Remove similar Strings in Python List by Levenshtein Ratio-CodePudding

I am trying to remove similar words in a python List by calculating the Levenshtein ratio between them. If the ratio is >0.9 the word should be removed. So I have to create a loop that iterates through the list and compare each word with each other word and then remove them if the ratio is to high. Unfortunately I haven't quite figured out how to implement that in python, since I cannot iterate through a list and remove its contents. My first naive idea was sth. like the code seen below, which doesn't work, since it skips half the elements. Any help would be appreciated.

word_list = ['asf', 'bcd', 'ase', 'cdf', 'asl']

The Goal here would be to remove the elements 'ase' and 'asl' because they are similar to 'asf' My first attempt looked like this:

for word in word_list:
    for x in word list:
       if Levenshtein.ratio(word, x) >= 0.9:
          word_list.remove(word)

CodePudding user response：

using difflib you can match the similar strings in a list. and then remove the similar strings.

import difflib

word_list = ['asf', 'bcd', 'ase', 'cdf', 'asl']

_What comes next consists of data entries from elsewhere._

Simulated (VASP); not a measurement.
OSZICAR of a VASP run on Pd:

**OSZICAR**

close_match = difflib.get_close_matches('asf', word_list)
close_match.remove('asf')

result = []
for i in word_list:
    if i not in close_match:
        result.append(i)
print(result)

>>> ['asf', 'bcd', 'cdf']

CodePudding user response：

You could try something like below:

# Output list
output = []

for word in word_list:
    for x in word list:
        # Change our logic, and look for values below 0.9 - Then add those to our output list
       if not Levenshtein.ratio(word, x) >= 0.9 and (word not in output):
          output.append(word)